Every server role that you have probably has something installed on it, like apache, or nginx or mysql or elasticsearch etc. For every role you should ensure that each of the components you depend on has at least one script deployed to monitor it. We provide scripts for most commonly used services. If your service is not listed then you may need to create a plugin to cover it, or request one via email to firstname.lastname@example.org
In our example before we had todo,prod and web tags. These boxes only run Nginx. In the Dataloop UI we would therefore drag the Nginx plugin on top of the 'web' tag so that it will automatically deploy and start sending back metrics.
It is worth noting at this stage that some plugins require some configuration. You should always click 'edit' on a plugin, select a server to test it on and hit run. The console will show either an error, which needs fixing by either configuration or setting some variables in the script. In the case of variables we tend to put good comments into the script so it's easy to see what variables to update. Commonly altered variables will always be set at the top of the script in uppercase.
In a ideal world you'd have base running on every system via the all tag. Then a plugin deployed for every service you have. Ultimately this will all be auto discovered, but for now you need to assign the correct plugins.
You will also undoubtedly have some things you want to check that we don't have out-of-the-box. For these things write some quick check scripts in the browser, test them via the run button, and drag them onto the tag you wish to run them on to deploy.
Monitoring is an ongoing effort. You should aim for good coverage out of the gate, however, you will need to continually add check scripts as services are added, or as gaps in your monitoring are found (usually as a result of incident reviews and postmortems). The more boolean checks and meaningful metrics you have, the better the dashboards and alerts get when you create them.
Once you have good Nagios check script coverage it might be time to think about some other ways to improve your coverage.
Real-Time metrics: Not everything needs to be measured in real-time. You'll end up with a lot of coverage from the Nagios check scripts and you probably won't use all of those. We know this because we've got a great deal of experience collecting metrics in realtime that have never been used, ever, and likely never will. The argument for 'collect everything as you can never go back in time and enable it is valid' and for every case I've wanted to look at trends back in time, 30 second resolution check scripts have been good enough.

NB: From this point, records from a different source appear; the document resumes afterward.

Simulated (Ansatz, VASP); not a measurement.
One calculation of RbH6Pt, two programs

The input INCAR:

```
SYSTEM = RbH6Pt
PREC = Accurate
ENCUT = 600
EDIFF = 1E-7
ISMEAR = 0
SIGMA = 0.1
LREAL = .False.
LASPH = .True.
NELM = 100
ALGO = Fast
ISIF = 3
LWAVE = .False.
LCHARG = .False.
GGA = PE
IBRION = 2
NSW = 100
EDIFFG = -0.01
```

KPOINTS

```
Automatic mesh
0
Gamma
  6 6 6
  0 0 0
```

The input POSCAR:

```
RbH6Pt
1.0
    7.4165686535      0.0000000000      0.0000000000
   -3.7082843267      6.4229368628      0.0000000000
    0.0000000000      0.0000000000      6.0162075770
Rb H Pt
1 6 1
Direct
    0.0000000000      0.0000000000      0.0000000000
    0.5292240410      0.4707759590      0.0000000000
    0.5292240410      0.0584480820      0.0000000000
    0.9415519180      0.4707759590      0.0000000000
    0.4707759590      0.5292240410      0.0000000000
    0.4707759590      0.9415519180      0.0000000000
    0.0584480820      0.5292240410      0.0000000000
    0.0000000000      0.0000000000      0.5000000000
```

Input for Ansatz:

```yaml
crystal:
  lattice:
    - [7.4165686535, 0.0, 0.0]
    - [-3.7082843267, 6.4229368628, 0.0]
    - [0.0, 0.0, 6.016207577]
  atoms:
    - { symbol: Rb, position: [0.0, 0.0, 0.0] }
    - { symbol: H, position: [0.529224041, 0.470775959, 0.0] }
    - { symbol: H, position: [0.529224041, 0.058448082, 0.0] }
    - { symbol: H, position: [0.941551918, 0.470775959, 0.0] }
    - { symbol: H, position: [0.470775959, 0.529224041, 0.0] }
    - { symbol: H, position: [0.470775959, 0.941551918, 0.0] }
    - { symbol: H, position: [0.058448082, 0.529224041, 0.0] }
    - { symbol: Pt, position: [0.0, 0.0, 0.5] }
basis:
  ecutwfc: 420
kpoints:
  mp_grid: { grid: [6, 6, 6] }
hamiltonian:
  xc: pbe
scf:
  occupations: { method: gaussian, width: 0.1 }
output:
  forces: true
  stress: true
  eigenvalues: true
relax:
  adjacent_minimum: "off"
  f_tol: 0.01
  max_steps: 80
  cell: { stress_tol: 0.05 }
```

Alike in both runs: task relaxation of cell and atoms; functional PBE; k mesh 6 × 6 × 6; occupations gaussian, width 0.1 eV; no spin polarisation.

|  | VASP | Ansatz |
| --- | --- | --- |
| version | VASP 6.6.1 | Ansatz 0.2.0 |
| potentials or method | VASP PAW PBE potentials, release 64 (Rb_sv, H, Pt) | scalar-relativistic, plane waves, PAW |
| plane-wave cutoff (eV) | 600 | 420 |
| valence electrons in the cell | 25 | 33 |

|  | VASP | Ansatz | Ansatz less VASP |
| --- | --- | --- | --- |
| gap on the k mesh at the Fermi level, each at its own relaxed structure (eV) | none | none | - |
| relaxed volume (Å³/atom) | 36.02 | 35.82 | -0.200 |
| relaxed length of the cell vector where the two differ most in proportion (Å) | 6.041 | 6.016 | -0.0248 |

You can install 3rd party agents like CollectD or BrightCover Diamond, configured with the agent fingerprint as the metrics prefix to send metrics back to Dataloop in realtime. Doing this provides real-time metrics at the expense of additional complexity that needs to be managed outside of Dataloop. Use these tools if you want to spend the time setting them up and would like to create dashboards that update faster and alert on highly time sensitive items. We would however caution that this adds complexity back into your configuration management and typically puts the setup work back onto a select number of people.
You can fire metrics at graphite.dataloop.io at one second resolution. These metrics 'append' the agent metrics, in so far as they bind to an agent fingerprint so they look like they come from the same source as your nagios plugins from that server. We have a support page dedicated to how graphite metrics work.
Examples of things you may want realtime metrics on are api response times or message queue statistics. These power the graphs that people stare at when there is an issue, and they expect to see immediate changes when something is fixed. We recommend you run scripts that send these real-time metrics to us from the boxes themselves, hitting localhost. This way they append the Nagios metrics and you can use the same tagging system in Dataloop to aggregate all response times across multiple hosts in a tag in graphs and alerts. You'll then see instantly which box has the problem.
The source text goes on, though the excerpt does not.